MySpace, Your Space: Do You Want To Dance?
by Marjorie Dorfman

Outer, inner, wall or just plain "give me space," has been transmuted into yet another meaning in modern terms. It’s called MySpace. What is this phenomenon, why is it so popular and what does it want from us? Read on for some truth, if you have time and some room.

Social networking in this day and age translates into the Santa Monica-based interactive social networking website known by those in the know and otherwise as MySpace. Users submit their own personal data, which includes a network of friends, personal profiles, photos, blogs and even an internal search engine and email system. Although headquartered in California, the parent company is in The Big Apple, aka New York City. According to Alexa Internet, MySpace is currently the world’s sixth most popular English language website and the third most frequented site in the United States. More significantly, the term has oozed its way into the mainstream of pop culture, especially in English-speaking countries.

Maintaining a staff of some 300 people, MySpace reportedly attracts 230,000 new registrants every day! Founded in July of 2003, some say by Tom Anderson, Chris DeWolfe and a small team of programmers, the company was bought by Rupert Murdoch’s News Corporation in July of 2005. The corporate history and status of Tom Anderson as the founder of the company has been the subject of much debate in the last few years.

A typical MySpace profile contains two standard sections, one called "About Me" and the other, "Who I Would Like To Meet?" This is the new age lovelorn/personal column, with specific details about individual interests and preferences that range from race and religion to sexual orientation. MySpace allows for few surprises, as images can be easily uploaded that will appear on the main page, and the side of the user’s name on any comments or messages that transpire between correspondents.

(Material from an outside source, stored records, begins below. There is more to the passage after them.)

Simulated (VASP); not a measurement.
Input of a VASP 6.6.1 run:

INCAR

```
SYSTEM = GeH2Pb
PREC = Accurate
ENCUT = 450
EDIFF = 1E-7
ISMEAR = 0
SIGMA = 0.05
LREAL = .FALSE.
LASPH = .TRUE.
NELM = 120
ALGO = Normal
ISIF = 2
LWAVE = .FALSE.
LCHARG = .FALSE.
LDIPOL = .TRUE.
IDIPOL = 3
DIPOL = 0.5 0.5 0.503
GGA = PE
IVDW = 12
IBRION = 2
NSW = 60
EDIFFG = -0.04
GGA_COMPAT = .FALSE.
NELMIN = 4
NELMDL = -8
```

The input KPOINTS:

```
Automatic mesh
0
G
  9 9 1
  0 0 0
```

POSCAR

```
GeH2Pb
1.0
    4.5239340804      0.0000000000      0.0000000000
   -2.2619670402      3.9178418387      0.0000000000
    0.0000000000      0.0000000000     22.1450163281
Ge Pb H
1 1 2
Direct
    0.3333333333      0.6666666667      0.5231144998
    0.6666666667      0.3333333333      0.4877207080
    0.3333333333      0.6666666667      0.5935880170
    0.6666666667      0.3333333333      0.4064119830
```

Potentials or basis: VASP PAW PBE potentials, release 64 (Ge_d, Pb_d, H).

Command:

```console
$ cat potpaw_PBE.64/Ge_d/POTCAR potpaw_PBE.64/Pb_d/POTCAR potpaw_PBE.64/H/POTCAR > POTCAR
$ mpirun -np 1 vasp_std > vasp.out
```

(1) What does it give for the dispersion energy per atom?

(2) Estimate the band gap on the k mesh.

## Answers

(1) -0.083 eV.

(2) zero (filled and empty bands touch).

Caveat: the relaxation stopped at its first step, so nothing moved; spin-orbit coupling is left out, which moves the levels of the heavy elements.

The success of MySpace is perhaps due at least in part, to the amazing versatility it provides to a user. At his or her fingertips, profile pages can be customized by entering HTML and the general appearance of a page can be changed easily by entering CSS in a <style>…</style> element into one of the fields. This will override the page’s default style sheet and can be changed as frequently as the user’s mood. (This is the mood ring of the modern age, if you will.)

Features like bulletins and group message boards and other dynamics are open to everyone on a MySpace user’s list. Bulletins are convenient and can be used to notify an entire list of friends without resorting to messaging users individually. They can be on any subject and are deleted automatically after 10 days. Users can also share a common page and message board. Profiles may contain a general friends profile with the ability to add at least one favorite song to the picture. For musicians, up to four MP3 songs may be added, but they must be either the musician’s own creation or proof must be shown that the original copyright owner of the work has given permission to upload the music.

The music industry has been permanently altered by the MySpace phenomenon in many ways. Many barriers previously in place for the new musician trying to reach a potential audience have been removed. MySpace cuts out that annoying middleman, so to speak. One well-known band, The Arctic Monkeys, used the spam feature of MySpace to attract hundreds of new fans before signing up with Domino Records. Musicians can keep up to date with their gigs and investigate new bands from the comfort of their offices.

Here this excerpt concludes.